Dubrovnik: Pearl of the Adriatic

See our gallery of photos tagged with “dubrovnik”.

We had a great three-night stay in Dubrovnik — the most beautiful of the Croatian cities we visited. Our soba here was in the heart of the old town, just a few blocks from the main square and literally a few feet from Dubrovnik’s famous walls. Our hosts were a very nice couple who gave us tips on the best beaches, as well as a few beach towels to boot.

Given that we’re a little behind on our blog, we thought we’d keep this post to a list of highlights and photos. However, don’t interpret our lack of words as a lack of enjoyment — we absolutely loved this city and can’t recommend it enough!

Dubrovnik highlights:

  • Walking the walls that surround the medieval old town. You get an amazing view of the entire city and surrounding water and islands.
  • Sitting outside at a cafe/bar called Buza and watching the sun set.
  • Swimming in the Adriatic.
  • Exploring the old streets with no real destination.





Feeling the Korčula calm

See our gallery of photos tagged with “korcula”.

The island of Korčula is one of those places where you can’t help but take a deep breath of contentment every few minutes. It is beautiful, slow-paced, and wonderfully relaxed. Our two days there were spent slowly wandering the town’s stone-paved streets, sitting by the water, and eating some great pizza and ice cream. It was just a completely relaxing and soothing place to be.
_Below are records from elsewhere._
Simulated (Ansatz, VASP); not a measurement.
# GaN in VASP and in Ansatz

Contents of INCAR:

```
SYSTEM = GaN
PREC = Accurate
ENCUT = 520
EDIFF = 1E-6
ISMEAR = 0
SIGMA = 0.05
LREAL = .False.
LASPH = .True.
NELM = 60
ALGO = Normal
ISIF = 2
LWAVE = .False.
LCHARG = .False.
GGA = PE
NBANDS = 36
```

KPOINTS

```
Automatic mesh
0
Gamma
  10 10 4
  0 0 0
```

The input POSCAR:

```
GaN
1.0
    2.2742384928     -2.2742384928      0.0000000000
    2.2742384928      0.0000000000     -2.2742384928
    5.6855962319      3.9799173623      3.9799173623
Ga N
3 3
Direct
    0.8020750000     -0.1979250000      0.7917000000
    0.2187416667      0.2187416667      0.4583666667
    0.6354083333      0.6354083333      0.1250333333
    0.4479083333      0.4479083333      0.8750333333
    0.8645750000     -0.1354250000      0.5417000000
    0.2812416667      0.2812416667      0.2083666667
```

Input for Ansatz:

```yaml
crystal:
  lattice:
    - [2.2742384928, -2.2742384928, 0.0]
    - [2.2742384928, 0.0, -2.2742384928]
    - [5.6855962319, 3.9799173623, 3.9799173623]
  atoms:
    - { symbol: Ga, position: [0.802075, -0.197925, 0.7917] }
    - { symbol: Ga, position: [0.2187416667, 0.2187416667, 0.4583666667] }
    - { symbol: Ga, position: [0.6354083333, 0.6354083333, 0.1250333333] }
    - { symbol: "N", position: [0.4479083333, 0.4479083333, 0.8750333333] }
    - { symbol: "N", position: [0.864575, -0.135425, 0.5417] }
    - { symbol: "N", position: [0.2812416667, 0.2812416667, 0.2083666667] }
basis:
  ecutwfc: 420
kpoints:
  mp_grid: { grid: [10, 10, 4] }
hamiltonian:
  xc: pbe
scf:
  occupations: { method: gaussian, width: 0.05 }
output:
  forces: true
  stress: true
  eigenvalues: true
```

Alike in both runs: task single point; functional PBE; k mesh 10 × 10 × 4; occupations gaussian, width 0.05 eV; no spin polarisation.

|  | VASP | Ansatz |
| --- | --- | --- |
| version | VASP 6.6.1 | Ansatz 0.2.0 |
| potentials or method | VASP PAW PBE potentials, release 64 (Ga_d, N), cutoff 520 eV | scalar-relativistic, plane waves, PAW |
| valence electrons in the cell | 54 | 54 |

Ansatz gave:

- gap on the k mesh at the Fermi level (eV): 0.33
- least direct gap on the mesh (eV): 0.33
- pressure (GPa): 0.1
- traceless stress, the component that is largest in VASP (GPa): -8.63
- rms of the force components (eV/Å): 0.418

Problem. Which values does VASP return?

We took a bus to Korčula town from another town called Vela Luka (where our boat from Split docked), so we got to see a lot of the island’s inner landscape as well. It was full of these old stone walls and many, many beautiful vineyards. It was pretty amazing how this huge bus was able to navigate the very narrow and twisting country roads, but it didn’t seem to faze the driver at all.

One thing that fascinated both of us about Korčula was the very different weather patterns that we experienced on each of our two nights. When we arrived in Korčula on Sunday afternoon, wind was whipping through the small streets and up against the various beaches. Our soba host told us this was the mistral, or “natural air-conditioning” that passed through Korčula every now and then. That night, the west-facing side of the island was absolutely pummeled by wind. There were large waves in the water, flags were whipping around and it felt a bit like a storm was brewing. (Our video shows the mistral in action.) All of the outdoor restaurants are on the east-facing side of the island, so we walked over there and it was a completely different experience. You would never have known about the strong wind on the other side. And then the very next day, the winds never showed up. The afternoon and entire evening were as calm as could be. So interesting …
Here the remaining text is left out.